I had a conversation earlier today with a few friends about Hausa representation in Dare Art-Alade's new video for "Ba Ni Kidi."
My friend took issue with Dare's "weird" Hausa (the title is grammatically incorrect, he thinks), but I'm more concerned about the circus, the monkey, the magic... it just felt a bit too Aladdin's Genie for me. It is almost like the singer forgot the song was in Hausa, and decided to go Arabian Nights route instead.
I only mean to make an observation -- and not pick on Dare Art-Alade -- when I say that this video has me thinking about Hausa people and their place in Nigeria's mainstream culture. The only thing even remotely Hausa about me is my name, but it's worth lending a thought to the representation of the Hausa -- or lack thereof -- in Nigerian pop culture. And no, I don't mean somebody saying "Nagode Jesu" in church songs, or Style Plus singing a hook to a song in the language.
In addition to being, according to some observers, the least likely to be educated in Nigeria, Hausas have been left behind in Nigeria's popular culture. The artist Zaaki never did get other Hausas to come to the fore in Nigerian music. I am not aware of any major Hausa actresses in Nigerian films who identifies with being Hausa the way Funke Akindele and Omotola Jalade-Ekeinde do with being Yoruba, or Genevieve Nnaji, Patience Ozorkwor (sorry if I'm butchering it), Stephanie Okereke and Rita Dominic are so obviously Igbo. Hausa films are much younger an industry than Yoruba and Igbo ones, but I wonder about their distribution in Lagos; if they only get around in Kano and Kaduna, it will only strengthen Hausa's isolation from Nigeria's mainstream. I am Yoruba, and the people and culture are so thoroughly a part of pop culture that one cannot but notice Hausas' absence when one compares. Couple this with the power Hausa elites have in Nigeria's polity, you get a lot of room for resentment and misrepresentation aided by silence of the group in the mainstream.
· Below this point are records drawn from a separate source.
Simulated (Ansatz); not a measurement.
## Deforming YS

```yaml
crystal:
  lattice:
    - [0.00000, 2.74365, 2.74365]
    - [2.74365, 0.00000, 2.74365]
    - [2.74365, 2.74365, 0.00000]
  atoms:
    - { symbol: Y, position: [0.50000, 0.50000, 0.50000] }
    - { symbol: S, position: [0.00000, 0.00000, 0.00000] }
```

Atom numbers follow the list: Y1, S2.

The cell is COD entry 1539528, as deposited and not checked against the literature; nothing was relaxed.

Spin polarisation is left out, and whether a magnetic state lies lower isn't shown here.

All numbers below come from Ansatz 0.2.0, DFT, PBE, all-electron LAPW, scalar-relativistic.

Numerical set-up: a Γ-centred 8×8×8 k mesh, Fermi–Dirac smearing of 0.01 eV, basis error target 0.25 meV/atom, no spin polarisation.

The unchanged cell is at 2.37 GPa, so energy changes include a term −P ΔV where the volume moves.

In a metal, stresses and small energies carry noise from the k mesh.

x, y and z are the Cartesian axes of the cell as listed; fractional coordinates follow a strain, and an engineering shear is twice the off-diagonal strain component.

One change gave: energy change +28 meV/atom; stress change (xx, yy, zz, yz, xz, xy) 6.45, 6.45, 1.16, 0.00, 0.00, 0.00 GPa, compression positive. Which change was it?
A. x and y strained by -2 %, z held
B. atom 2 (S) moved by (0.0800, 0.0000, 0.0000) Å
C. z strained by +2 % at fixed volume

And then there's this video.
What makes the video so repellent to me is the near voicelessness of the people whose language and image is used in this song. I know Dare probably just means to put together a fun, interesting music video, but I know that if someone put together a not-so-flattering/ even slightly mocking video on Yorubas, there'd be more of a reaction across followers of Nigerian music. I wonder what a Hausa person would think seeing this, and how they will feel about their inability to affect the way they are being depicted in the popular culture of their own country.